The Influence Industry: Opponents of unlimited outside election spending take issue to FCC

March 23, 2011

Democrats and public-interest groups have been trying for more than a year to limit the impact of a Supreme Court decision allowing unlimited outside spending on elections. So far, they haven’t had much luck.

But now a telecommunications lawyer has come up with a novel idea: Take it to the Federal Communications Commission .

Andrew Schwartzman, policy director for the Media Access Project, a consumer advocacy group, filed a petition with the agency this week arguing that it should force political groups to disclose information about their top donors when they run political ads.

In fact, Schwartzman asserts, the FCC has had the power to do so for decades.

Under current regulations, some of which date to the 1940s, the FCC requires disclosure only for the group claiming responsibility for the ad, no matter how the group paid for it.

But Schwartzman says the Communications Act of 1934 and subsequent legislation calls for a much broader standard: disclosure of those actually paying for the message.

The petition asks that the FCC revise its rules to require groups to disclose financial backers who contribute more than 10 percent of the groups’ budget, in public documents filed with broadcast stations.

The proposal would also require on-air disclosures for donors who provide more than a quarter of a television commercial’s budget or more than a third of the cost of a radio commercial.

“The statutory objective of informing the electorate about who is the ‘true’ sponsor of political messages is not being met,” Schwartzman wrote in the media project’s petition. He added: “Existing campaign finance and IRS regulations allow organizations which are often hollow shells for one or a few organizations or individuals to purchase commercials without identifying the source of their funding.”

The petition is the latest volley in the ongoing battle over campaign finance regulations following last year’s decision in Citizens United v. Federal Election Commission , which allows corporations and unions to spend unlimited amounts on elections. The White House and congressional Democrats responded with legislation that would impose greater disclosure requirements, but Senate Republicans blocked the measure.

Needless to say, many conservatives don’t like the idea of forcing more disclosure through FCC regulations, either. The Center for Competitive Politics, which has supported the Citizens United case and other challenges to federal campaign-finance law, said the proposal was an attempt to impose “onerous” political restrictions through the “back door” at the FCC.

“The rule is completely unworkable and would provide voters with clutter at best and misinformation at worst,” said Allison Hayward, the group’s vice president of policy. “The FCC should reject this proposal for junk disclosure.”

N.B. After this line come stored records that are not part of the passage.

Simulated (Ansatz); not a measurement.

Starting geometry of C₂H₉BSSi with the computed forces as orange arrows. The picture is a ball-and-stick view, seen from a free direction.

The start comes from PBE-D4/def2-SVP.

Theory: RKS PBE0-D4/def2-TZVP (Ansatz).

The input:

Although the courts and Congress have not been kind to campaign finance rules lately, the FCC may be more promising for pro-regulation groups. The commission is split 3 to 2 in favor of Democrats, including Chairman Julius Genachowski, who has close ties to President Obama.

The other two Democratic commissioners, Mignon Clyburn and Michael J. Copps, signaled support for the idea this week. Copps said the FCC should “exercise the authority I believe it already possesses to require full and complete disclosure of political ad sponsorship.”

“The law of the land issued in the Citizens United decision by the U.S. Supreme Court allows unions and corporations to buy political advertisements, but it does not mean that citizens should be left in the dark as to who is making an argument to voters,” he said.

A swipe at fee limits

A roiling Capitol Hill debate over debit-card fees has attracted input from banks, credit unions, retailers, mom and pop stores, universities and a host of other players.

Now we can add teachers to the mix.

The National Education Association — the influential teachers’ union — sent a letter to House and Senate leaders this week urging a delay in implementing limits on “swipe fees” for debit cards that were enacted as part of last year’s financial regulatory overhaul.

“We believe that this amendment, while well-intentioned, could have a significant negative impact on the cost of mainstream banking services to middle and lower-income consumers, including teachers and education support professionals, because of the benefits currently made possible by debit cards,” the NEA said in its letter.

The NEA, which offers its members branded credit cards, joins major banks and credit unions in opposing the limits, arguing that they will force financial institutions to swallow losses or pass costs on to consumers.

But proponents of swipe-fee limits, including major consumer advocacy groups and mega-retailers such as Wal-Mart, say large banks and credit-card companies were gouging merchants with arcane and hidden fees. Other major unions and education groups have come out in favor of the limits.

The main focus of opponents now is an attempt to head off the Federal Reserve, which has proposed limiting the debit swipe fee to 12 cents, which is about 70 percent lower than the average fee on such transactions last year. Congress is considering bills that would halt implementation of the limits to study the issue further.